Boy, 17, and man appear before court charged with murdering Domino’s delivery driver who was stabbed to death on his last shift before starting dream job
- Thavisha Peiris had asked to go home sick but was persuaded to take on extra deliveries
- Pizzas were his final delivery before he started job as an IT consultant
- Graduate found slumped over wheel of car with fatal stab wounds
- Two charged with murder will appear before magistrates in Sheffield
PUBLISHED: 08:30, 2 November 2013
Two people have been charged with the murder of Thavisha Lakindu Peiris, pictured
Two people have been charged with murdering Thavisha Peiris as he delivered his last pizza before starting his dream job as an IT consultant.
Shamraze Khan, 25, of Sheffield and a 17-year-old, who cannot be named for legal reasons, appeared at Sheffield Magistrates’ Court today for a five-minute hearing.
The body of Mr Peiris, 25, was discovered in his car last Sunday night – he had suffered stab wounds.
On the night he died, Mr Peiris had been delivering his last pizza on his final shift as a Domino’s courier in Sheffield, a part-time job that had helped fund his studies.
Colleagues, who went to look for Mr Peiris when he failed to deliver his order, found his body slumped in his silver Toyota Yaris at around 10.30pm.
Khan and the youth were held in custody by magistrates before their next appearance at Sheffield Crown Court on November 15.
Tonight, around 60 of Mr Peiris’s friends and members of the Sheffield Sri Lankan community gathered for a vigil at his home in the Fir Vale area of Sheffield.
The terraced house was packed for the Buddhist ceremony. His friends said the hour-long vigil involved religious elements led by Buddhist leaders as well as food and tributes.
Speaking from their home in Colombo, Sri Lanka, Mr Peiris’s family described him as the “most caring and loving son a parent could have”.
His father Sarath Mahinda Peiris and mother Vajira Peiris Narangoda said: ‘We sent our son to the UK to study so he can have a better life. Now we are left with only a broken heart.
‘We were devastated and shocked to hear of our son’s tragic end and we are still unable to comprehend that he is actually gone.
‘Thavisha was one of the most caring and loving sons a parent could have. He was full of life and always had a smile on his face. Anyone who met him immediately liked him.’
Mr Peiris’s older brother Pramod Chetheka Peiris said: ‘I am heartbroken. My brother Thavisha was the centre of our world.
‘He gave us so many reasons to smile. He was kind and considerate and we were extremely proud of his achievements.
‘We were so happy that he was doing so well in England.’
Mr Peiris came to the UK to finish an IT degree and graduated from Sheffield Hallam University in 2011.
He had just secured a job as an IT consultant in the city.
His colleagues and police said he had been feeling unwell during his last shift and was going to go home early but agreed to deliver one last order.

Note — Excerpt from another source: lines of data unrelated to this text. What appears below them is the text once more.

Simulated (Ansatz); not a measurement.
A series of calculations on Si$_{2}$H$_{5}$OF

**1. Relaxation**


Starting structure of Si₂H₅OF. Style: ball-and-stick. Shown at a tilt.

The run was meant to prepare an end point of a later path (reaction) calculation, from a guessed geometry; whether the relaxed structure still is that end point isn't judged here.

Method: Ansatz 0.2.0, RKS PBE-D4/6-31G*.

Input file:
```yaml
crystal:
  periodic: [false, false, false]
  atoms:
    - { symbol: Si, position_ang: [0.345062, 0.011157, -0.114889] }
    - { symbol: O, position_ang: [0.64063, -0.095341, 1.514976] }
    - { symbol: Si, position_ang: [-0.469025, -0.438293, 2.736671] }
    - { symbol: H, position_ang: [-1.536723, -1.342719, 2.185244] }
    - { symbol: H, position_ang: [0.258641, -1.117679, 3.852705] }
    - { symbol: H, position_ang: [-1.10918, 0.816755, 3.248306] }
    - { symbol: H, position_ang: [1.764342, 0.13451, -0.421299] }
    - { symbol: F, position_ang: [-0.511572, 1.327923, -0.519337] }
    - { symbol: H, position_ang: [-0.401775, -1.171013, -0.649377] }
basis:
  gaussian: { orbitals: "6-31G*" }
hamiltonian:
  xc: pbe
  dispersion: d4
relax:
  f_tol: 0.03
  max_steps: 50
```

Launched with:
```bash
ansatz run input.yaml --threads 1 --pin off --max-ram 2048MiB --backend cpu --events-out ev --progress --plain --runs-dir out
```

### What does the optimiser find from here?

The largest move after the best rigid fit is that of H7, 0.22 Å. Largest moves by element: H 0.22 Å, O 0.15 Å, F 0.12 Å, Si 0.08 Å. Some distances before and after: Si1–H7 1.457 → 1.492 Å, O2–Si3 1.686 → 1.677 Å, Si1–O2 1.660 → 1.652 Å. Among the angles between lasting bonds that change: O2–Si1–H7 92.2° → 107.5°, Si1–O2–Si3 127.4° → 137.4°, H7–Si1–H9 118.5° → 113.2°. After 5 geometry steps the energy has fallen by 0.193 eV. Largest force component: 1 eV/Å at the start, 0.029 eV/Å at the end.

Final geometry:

Domino’s Pizza has said it was funding the cost of flying Mr Peiris’s family to the UK in the coming days.
Mr Peiris came from a hard-working family. His father, who worked for a petrochemical plant before his retirement and his mother, a housewife, saved hard for their children’s education and sent him to a well-regarded school in the Sri Lankan capital.
After studying IT, Mr Peiris moved to Britain in 2011 to do a ‘top-up’ course required to bring his qualifications up to degree level. He won a place at Sheffield Hallam University, graduating that year with a degree in information technology.
Shortly before his death, he had landed a job as an IT consultant and had been ‘excited’ about starting a career.
On the evening he died, he had told his bosses that he was feeling ill and asked to finish work early. However, he agreed to deliver one last pizza before going home and set off at 9.50pm. When he failed to deliver the order, his colleagues became concerned and set off to find him.
They spotted the company’s Toyota Yaris parked in a residents’ bay near the delivery address at 10.30pm, with Mr Peiris ‘slumped in his vehicle’.
Ravi Marripudi, the manager at Domino’s Pizza, said the branch had received a phone call chasing up the order 15 minutes after Mr Peiris had left to make the delivery. .
‘When another driver came back I sent him down and they found Thavisha,’ said Mr Marripudi.
Mr Peiris shared a house with other Sri Lankans. Hassan Natheer, 25, who lived with him, said: ‘He was a calm and kind person. He just worked hard and did what he was told to do.
‘He didn’t complain or demand anything. He loved the job and he was committed to his work, but he was ready for the next step in his life. We can’t believe he is not with us. We are trying to take it in.’
Sunil de Silva, a friend in Colombo, said: ‘This is so tragic, such a waste of a life. He went to the UK to study at personal cost to his family and to better himself through education.
‘It is so hard to believe that this has happened. He came from a lovely family and he was quiet and hard working, but also very bright with a funny side.’